Economic historians trace the onset of the Rust Belt to the year 1970. This was the year the Occupational Health and Safety Act was passed and the Environmental Protection Agency was created. The unintended economic consequences which followed devastated industrial cities from Detroit to Flint to Gary to Toledo to Pittsburgh.
Heavy industry has several basic needs, with none being more important than a dependable supply of affordable energy. The combination of the Arab oil embargo spiking petroleum prices and EPA’s cost effect on electricity production removed what was once a major competitive advantage for the United States globally throughout the '70s and beyond. OSHA regulations had three major consequences. OHSA standards made workplace injury litigation substantially easier to successfully pursue. As an additional consequence, employers found themselves with substantially higher insurance premiums while expensing billions on new workplace safety requirements.

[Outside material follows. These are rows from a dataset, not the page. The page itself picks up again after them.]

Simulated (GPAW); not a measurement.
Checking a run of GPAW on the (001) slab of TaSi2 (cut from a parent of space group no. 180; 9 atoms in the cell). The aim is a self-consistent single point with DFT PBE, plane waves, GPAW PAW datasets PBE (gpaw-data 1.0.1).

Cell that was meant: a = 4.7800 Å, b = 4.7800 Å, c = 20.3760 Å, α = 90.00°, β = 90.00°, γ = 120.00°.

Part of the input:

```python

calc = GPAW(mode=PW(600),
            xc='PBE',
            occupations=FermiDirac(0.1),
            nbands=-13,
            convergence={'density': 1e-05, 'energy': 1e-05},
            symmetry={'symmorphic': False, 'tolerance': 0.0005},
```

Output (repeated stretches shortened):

But while OSHA, EPA, and even the oil embargo all contributed to Rust Belt manufacturing cities such as Detroit’s downfall, labor law itself was also a major contributor. No public-sector pension plan or union bargaining agreement governing hiring practices I am aware of was ever planned to be able to handle a 25% drop off in population tax base. Yet that is exactly what has occurred in Detroit. Labor law prevented public officials from scaling back the cities’ workforce while need for services declined. Michigan lost nearly 50% of all its manufacturing jobs during the 2000s, with Detroit hit particularly hard.
Whether Detroit goes bankrupt or not, its history should stand as
a stark reminder of the consequences of anti-business federal legislation and legalizing public sector labor unions.